Businesses team up with transport agency to investigate discrepancies in Fuelsaver data.
Posted on 08 April, 2022
Emissions figures ‘exaggerated’

A company that supplies compliance certificates for vehicles imported into New Zealand has flagged up issues with Fuelsaver data when it comes to the feebate scheme, which got under way this month.

Joe Barnett, of SOC NZ Ltd, says it has become evident that for many European vehicles the carbon dioxide (CO2) emissions that have been recorded by the government appear to be “higher than expected”.

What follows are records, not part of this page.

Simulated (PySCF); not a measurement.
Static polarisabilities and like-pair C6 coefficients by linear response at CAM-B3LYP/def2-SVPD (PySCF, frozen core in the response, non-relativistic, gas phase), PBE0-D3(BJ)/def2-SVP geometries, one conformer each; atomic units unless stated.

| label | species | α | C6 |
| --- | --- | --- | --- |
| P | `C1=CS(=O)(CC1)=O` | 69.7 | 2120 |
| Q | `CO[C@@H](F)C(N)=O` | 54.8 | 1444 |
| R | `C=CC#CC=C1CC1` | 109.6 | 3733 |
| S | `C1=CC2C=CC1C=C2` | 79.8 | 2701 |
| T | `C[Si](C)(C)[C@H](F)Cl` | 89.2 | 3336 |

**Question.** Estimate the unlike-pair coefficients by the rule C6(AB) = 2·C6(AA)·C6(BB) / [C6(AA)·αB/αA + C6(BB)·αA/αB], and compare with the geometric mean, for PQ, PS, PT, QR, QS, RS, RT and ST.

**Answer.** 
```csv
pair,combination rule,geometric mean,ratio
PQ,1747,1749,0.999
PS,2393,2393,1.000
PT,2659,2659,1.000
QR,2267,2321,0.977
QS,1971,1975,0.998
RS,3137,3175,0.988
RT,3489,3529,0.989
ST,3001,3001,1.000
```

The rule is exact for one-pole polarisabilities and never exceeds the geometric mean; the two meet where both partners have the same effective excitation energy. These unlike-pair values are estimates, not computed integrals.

With the introduction of the clean car discount on April 1, to be followed by the roll-out of the clean car standard in January 2023, his company has teamed up with Munich-based TUV SUD and Waka Kotahi to investigate this.

Barnett says: “It appears that due to the method used in Japan to identify the CO2 emissions of European homologated vehicles, the CO2 values may be exaggerated.”

He points out this may add to the costs of registration for the clean car discount and, “as a double whammy”, also to compliance costs when the standard is launched.

SOC NZ Ltd has now reached an agreement with Waka Kotahi whereby its certificates will be changed, with effect from the start of this month, to include CO2 emissions data.

“If the data on our certificate gives a lower value than the data on Fuelsaver, we will be able to change the values for that specific VIN on the system, which can give significant savings,” explains Barnett.

“As with all Euro-homologated vehicles, this will be VIN-specific and a certificate will be required for every car.”

Barnett cites the example of a 2011 BMW 320i wagon. On Fuelsaver, this comes up with a rating of 206gCO2/km and attracts a registration charge of $862.50. With an SOC NZ certificate, it comes in as 164gCO2/km and attracts no fee.

“The way the system is designed and using the current feebate parameters, a vehicle producing over 191g/km will be liable for a CCD fee with a cap of $2,875 [equivalent to 253gCO2/km].”

Barnett adds that – in some extreme cases – he has been told some used plug-in hybrids will attract the full fee of $2,875 “when our initial generic investigation indicates they would, in fact, be due to a significant rebate”.

“What this means effectively is that if a CO2 value can be reduced to be between 191g/km and 253g/km [currently], then there will be a saving at time of registration.

“As yet, we have not gathered a database of vehicles which will benefit. But this will build as we produce more certificates and from data we have in New Zealand.”